Simple processing of XML.

class d1_common.wrap.simple_xml.SimpleXMLWrapper(xml_str)

Bases: object

Wrap an XML document and provide convenient methods for performing simple processing on it.

Parameters

xml_str – str XML document to read, write or modify.

parse_xml(xml_str)
get_xml(encoding='unicode')

Returns:

str : Current state of the wrapper as XML

get_pretty_xml(encoding='unicode')

Returns:

str : Current state of the wrapper as a pretty printed XML string.

get_xml_below_element(el_name, el_idx=0, encoding='unicode')
Parameters
  • el_name – str Name of element that is the base of the branch to retrieve.

  • el_idx – int Index of element to use as base in the event that there are multiple sibling elements with the same name.

Returns

XML fragment rooted at el.

Return type

str

get_element_list_by_name(el_name, namespaces=None)
Parameters

el_name – str Name of element for which to search.

Returns

List of elements with name el_name.

If there are no matching elements, an empty list is returned.

Return type

list

get_element_list_by_attr_key(attr_key, namespaces=None)
Parameters

attr_key – str Name of attribute for which to search

Returns

List of elements containing an attribute key named attr_key.

If there are no matching elements, an empty list is returned.

Return type

list

get_element_by_xpath(xpath_str, namespaces=None)
Parameters

xpath_str – str XPath matching the elements for which to search.

Returns

List of elements matching xpath_str.

If there are no matching elements, an empty list is returned.

Return type

list

get_element_by_name(el_name, el_idx=0)
Parameters
  • el_name – str Name of element to get.

  • el_idx – int Index of element to use as base in the event that there are multiple sibling elements with the same name.

Returns

The selected element.

Return type

element

get_element_by_attr_key(attr_key, el_idx=0)
Parameters
  • attr_key – str Name of attribute for which to search

  • el_idx – int Index of element to use as base in the event that there are multiple sibling elements with the same name.

Returns

Element containing an attribute key named attr_key.

get_element_text(el_name, el_idx=0)
Parameters
  • el_name – str Name of element to use.

  • el_idx – int Index of element to use in the event that there are multiple sibling elements with the same name.

Returns

Text of the selected element.

Return type

str

set_element_text(el_name, el_text, el_idx=0)
Parameters
  • el_name – str Name of element to update.

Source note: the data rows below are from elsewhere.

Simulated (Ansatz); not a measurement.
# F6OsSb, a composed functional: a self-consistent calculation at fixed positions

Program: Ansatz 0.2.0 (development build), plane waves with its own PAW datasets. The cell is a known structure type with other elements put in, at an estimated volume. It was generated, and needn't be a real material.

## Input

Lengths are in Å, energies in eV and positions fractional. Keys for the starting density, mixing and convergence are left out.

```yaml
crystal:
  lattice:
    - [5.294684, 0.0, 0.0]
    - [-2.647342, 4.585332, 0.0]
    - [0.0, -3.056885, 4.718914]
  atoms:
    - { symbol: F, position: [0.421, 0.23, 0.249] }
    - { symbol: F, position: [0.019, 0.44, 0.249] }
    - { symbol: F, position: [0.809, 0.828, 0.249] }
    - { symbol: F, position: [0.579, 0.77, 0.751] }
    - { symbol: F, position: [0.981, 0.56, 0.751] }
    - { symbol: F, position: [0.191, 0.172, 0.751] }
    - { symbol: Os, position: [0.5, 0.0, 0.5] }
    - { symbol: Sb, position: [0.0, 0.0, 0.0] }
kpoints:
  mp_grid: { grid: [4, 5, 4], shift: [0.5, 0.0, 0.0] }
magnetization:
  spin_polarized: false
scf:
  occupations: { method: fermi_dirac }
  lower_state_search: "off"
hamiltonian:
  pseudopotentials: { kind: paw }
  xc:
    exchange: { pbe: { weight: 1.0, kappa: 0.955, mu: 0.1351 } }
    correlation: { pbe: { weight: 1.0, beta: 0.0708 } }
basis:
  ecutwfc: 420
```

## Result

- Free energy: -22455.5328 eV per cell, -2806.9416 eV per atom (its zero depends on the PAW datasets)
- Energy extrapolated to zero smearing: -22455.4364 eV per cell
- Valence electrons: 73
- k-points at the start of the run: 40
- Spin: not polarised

  • el_text – str Text to set for element.

  • el_idx – int Index of element to use in the event that there are multiple sibling elements with the same name.

get_element_text_by_attr_key(attr_key, el_idx=0)
Parameters
  • attr_key – str Name of attribute for which to search

  • el_idx – int Index of element to use in the event that there are multiple sibling elements with the same name.

Returns

Text of the selected element.

Return type

str

set_element_text_by_attr_key(attr_key, el_text, el_idx=0)
Parameters
  • attr_key – str Name of attribute for which to search

  • el_text – str Text to set for element.

  • el_idx – int Index of element to use in the event that there are multiple sibling elements with the same name.

get_attr_value(attr_key, el_idx=0)

Return the value of the selected attribute in the selected element.

Parameters
  • attr_key – str Name of attribute for which to search

  • el_idx – int Index of element to use in the event that there are multiple sibling elements with the same name.

Returns

Value of the selected attribute in the selected element.

Return type

str

set_attr_text(attr_key, attr_val, el_idx=0)

Set the value of the selected attribute of the selected element.

Parameters
  • attr_key – str Name of attribute for which to search

  • attr_val – str Text to set for the attribute.

  • el_idx – int Index of element to use in the event that there are multiple sibling elements with the same name.

get_element_dt(el_name, tz=None, el_idx=0)

Return the text of the selected element as a datetime.datetime object.

The element text must be a ISO8601 formatted datetime

Parameters
  • el_name – str Name of element to use.

  • tz – datetime.tzinfo Timezone in which to return the datetime.

    • Without a timezone, other contextual information is required in order to determine the exact represented time.

    • If dt has timezone: The tz parameter is ignored.

    • If dt is naive (without timezone): The timezone is set to tz.

    • tz=None: Prevent naive dt from being set to a timezone. Without a timezone, other contextual information is required in order to determine the exact represented time.

    • tz=d1_common.date_time.UTC(): Set naive dt to UTC.

  • el_idx – int Index of element to use in the event that there are multiple sibling elements with the same name.

Returns

datetime.datetime

set_element_dt(el_name, dt, tz=None, el_idx=0)

Set the text of the selected element to an ISO8601 formatted datetime.

Parameters
  • el_name – str Name of element to update.

  • dt – datetime.datetime Date and time to set

  • tz – datetime.tzinfo Timezone to set

    • Without a timezone, other contextual information is required in order to determine the exact represented time.

    • If dt has timezone: The tz parameter is ignored.

    • If dt is naive (without timezone): The timezone is set to tz.

    • tz=None: Prevent naive dt from being set to a timezone. Without a timezone, other contextual information is required in order to determine the exact represented time.

    • tz=d1_common.date_time.UTC(): Set naive dt to UTC.

  • el_idx – int Index of element to use in the event that there are multiple sibling elements with the same name.

remove_children(el_name, el_idx=0)

Remove any child elements from element.

Parameters
  • el_name – str Name of element to update.

  • el_idx – int Index of element to use in the event that there are multiple sibling elements with the same name.

replace_by_etree(root_el, el_idx=0)

Replace element.

Select element that has the same name as root_el, then replace the selected element with root_el

root_el can be a single element or the root of an element tree.

Parameters

root_el – element New element that will replace the existing element.

replace_by_xml(xml_str, el_idx=0)

Replace element.

Select element that has the same name as xml_str, then replace the selected element with xml_str

  • xml_str must have a single element in the root.

  • The root element in xml_str can have an arbitrary number of children.

Parameters

xml_str – str New element that will replace the existing element.

exception d1_common.wrap.simple_xml.SimpleXMLWrapperException

Bases: Exception